Our blog was recently affected by a rather clever little hack, and when I went searching for ways to remove it, I couldn’t find much. Here’s a brief writeup of what happened and how I fixed it.
Our Director of Internet Marketing Strategy, Sonny Cohen, spends some of his time searching Google and other search engines for keywords relative to our business. He began noticing that some of those results, while they would return pointers to our blog, were laced with keywords and links to various male enhancement drugs. When I searched our blog for these references, I couldn’t find anything.

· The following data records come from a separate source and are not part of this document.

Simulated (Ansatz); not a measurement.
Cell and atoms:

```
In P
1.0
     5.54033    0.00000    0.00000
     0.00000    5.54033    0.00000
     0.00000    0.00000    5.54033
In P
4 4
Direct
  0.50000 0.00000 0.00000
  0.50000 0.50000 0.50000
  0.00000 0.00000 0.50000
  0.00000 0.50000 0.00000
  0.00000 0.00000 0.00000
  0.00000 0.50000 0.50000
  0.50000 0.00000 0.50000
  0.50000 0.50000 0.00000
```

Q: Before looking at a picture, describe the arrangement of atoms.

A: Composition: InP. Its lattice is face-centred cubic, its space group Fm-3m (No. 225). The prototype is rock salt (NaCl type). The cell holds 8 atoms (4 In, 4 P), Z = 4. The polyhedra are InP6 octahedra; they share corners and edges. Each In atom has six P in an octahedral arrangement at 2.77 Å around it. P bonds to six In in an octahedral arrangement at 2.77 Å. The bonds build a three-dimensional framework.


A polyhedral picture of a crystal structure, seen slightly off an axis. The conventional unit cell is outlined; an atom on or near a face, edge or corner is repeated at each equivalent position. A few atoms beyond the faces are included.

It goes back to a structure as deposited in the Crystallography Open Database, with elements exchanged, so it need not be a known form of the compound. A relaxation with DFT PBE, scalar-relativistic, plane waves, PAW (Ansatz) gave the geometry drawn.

Here’s what I was seeing when I would search our blog for the phrase “test”:
But here’s what Google was seeing when it did the same search:
You may notice that the URL in that is to a local file. There are two ways you can see what your site looks like to Google. One is to change the User Agent on your browser to match that of the Googlebot. The other is to use the Webmaster Tool’s “Fetch As Googlebot” lab utility. I used the latter, and saved the resulting report as an HTML file and then opened that file in Chrome.
So why is Google seeing different results than anyone else who visits my site and runs that query? Something different must be happening when Google visits. I started running through the execution path of WordPress. The first file that is accessed is index.php. All this file does is turn on a theming variable and load wp-blog-header.php. So I moved on to that file. It looked like this:
$wp_did_header = true;
require_once( dirname(__FILE__) . '/temp.php' );
require_once( dirname(__FILE__) . '/wp-load.php' );
wp();
require_once( ABSPATH . WPINC . '/template-loader.php' );
}
temp.php? Never heard of it, let’s see what’s inside:
'vVhtc9pGEP6emfwHRfUUmGLg9IbkhNrUJrZnEsfFOGmKXc1ZOoMmQqInYYea/Pfu'
.'nnjRG6aZzNRj0Em7++yzu3erOw5/fXM4HU9fvnj5Ym8cRnFnz77q9T/2+sPK2WBw'
...snip for length...
.'6reTZEAXdDrl4QNzE/3F3Wy+iKjPxFe0gH7G+ML1IiecBfHiY+LyWLhsVmDlrQ7g'
.'cvonDPkW65UOKh6zCWuM44kvFr6Ialmvw1/fHP4L'
)));
Now that looks evil. Obfuscated code can’t be good. I decided to see what it does by replacing the “eval” with “print” and then I ran “php test.php” from that directory. The results are very long, but you can see them here.
Basically, the program tries to determine if we are a real person or a search engine bot by looking at things like our IP address and our user agent. If it determines we are human, it goes ahead and returns the standard header. If we’re a bot, it serves the content in “theme.html” which is identical to the second screenshot above.
So to clean things up, I removed the reference to temp.php from wp-blog-header.php, deleted the file temp.php and deleted the file theme.html.